Movies can win the Oscar for best picture without earning a screenplay nomination. But it doesn't happen often — just seven times in the 93-year history of the Academy Awards and only twice in the last six decades.
Want the list? Best picture winners without a screenplay nomination, ranked:
7. "The Broadway Melody" (1929) Let's be honest. You've probably only seen this cheesy movie — the first true Hollywood musical! — if you're an Oscars obsessive who wants to impress (alarm?) people by telling them you've seen every best picture winner. (Full disclosure: I'm one of these people.) There are countless musicals from this era that I'd recommend before enduring this one.
6. "Cavalcade" (1933) Reportedly Hitler's favorite film, which should provide some context to my ranking of "The Broadway Melody" above. It's one spot worse than the movie Hitler loved.
5. "Wings" (1927) The first best picture winner and the only silent movie to win the award. (The silent era salute "The Artist" could also count, I suppose, save for a couple of uses of sound.) The aviation stunt scenes hold up, so it's better than just a curiosity.
4. "Grand Hotel" (1932) It's the movie in which Garbo says, "I want to be alone." And it boasts an all-star cast that includes Joan Crawford, John and Lionel Barrymore, Wallace Beery and Jean Hersholt. If you're interested in what A-list talent looked like in Hollywood's Golden Era, this is the place to start.
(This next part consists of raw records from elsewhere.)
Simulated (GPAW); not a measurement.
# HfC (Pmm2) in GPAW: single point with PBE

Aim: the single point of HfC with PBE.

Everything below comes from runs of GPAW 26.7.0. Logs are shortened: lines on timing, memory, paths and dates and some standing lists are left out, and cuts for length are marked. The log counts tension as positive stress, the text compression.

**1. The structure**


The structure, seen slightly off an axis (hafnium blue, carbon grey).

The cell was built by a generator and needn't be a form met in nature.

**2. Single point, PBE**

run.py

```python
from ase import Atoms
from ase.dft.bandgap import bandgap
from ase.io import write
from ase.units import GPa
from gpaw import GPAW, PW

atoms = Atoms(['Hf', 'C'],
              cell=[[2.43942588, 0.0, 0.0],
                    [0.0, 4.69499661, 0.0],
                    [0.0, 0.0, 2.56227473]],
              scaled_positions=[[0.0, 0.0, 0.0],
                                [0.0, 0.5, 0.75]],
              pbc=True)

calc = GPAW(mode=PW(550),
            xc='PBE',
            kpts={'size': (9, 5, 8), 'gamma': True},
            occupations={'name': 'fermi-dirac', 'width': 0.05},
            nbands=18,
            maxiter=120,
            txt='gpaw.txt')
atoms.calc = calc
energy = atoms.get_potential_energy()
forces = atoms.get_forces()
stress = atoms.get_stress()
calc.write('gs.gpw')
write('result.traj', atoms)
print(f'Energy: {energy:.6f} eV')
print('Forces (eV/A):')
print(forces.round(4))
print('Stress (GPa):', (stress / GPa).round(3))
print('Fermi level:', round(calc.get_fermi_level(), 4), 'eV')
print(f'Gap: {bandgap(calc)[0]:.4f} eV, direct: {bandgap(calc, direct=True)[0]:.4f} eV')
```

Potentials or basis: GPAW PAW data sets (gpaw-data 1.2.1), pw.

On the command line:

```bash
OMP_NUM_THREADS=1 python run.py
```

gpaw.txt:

3. "The Sound of Music" (1965) Pauline Kael called this movie the "sugar-coated lie people seem to want to eat." Yes! It's delicious, like crisp apple strudel! And it seems to have undergone a reappraisal in recent decades, led by critics who don't hate life and all the nice things it offers.
2. "Hamlet" (1948) Laurence Olivier is Hamlet.
1. "Titanic" (1997) James Cameron's blockbuster so dominated the box office and popular culture that, amid the millionth replaying of Celine Dion's "My Heart Will Go On," haters had to find something to grouse about. My old friend L.A. Times film critic Kenny Turan spoke for a number of people when he called Cameron's screenplay a "hackneyed, completely derivative copy of old Hollywood romances, a movie that reeks of phoniness and lacks even minimal originality." Kenny did not like this movie. Admittedly, the film's dialogue can be corny, but the screenplay's construction itself is airtight.
So ... four movies from the Oscars' infancy, a Shakespeare adaptation and "Titanic" and "The Sound of Music," juggernauts that were impossible to ignore, even if you were so inclined. It's clear then that aspiring best picture contenders should at least have the appearance of literacy and the approval of the academy's writers branch voters. If not? Well, to quote Tommy, our favorite third-class passenger from the ever-quotable "Titanic": "Forget it, boyo."
Which screenplays will help this year's challengers rise and not sink to the bottom? Let's take a look.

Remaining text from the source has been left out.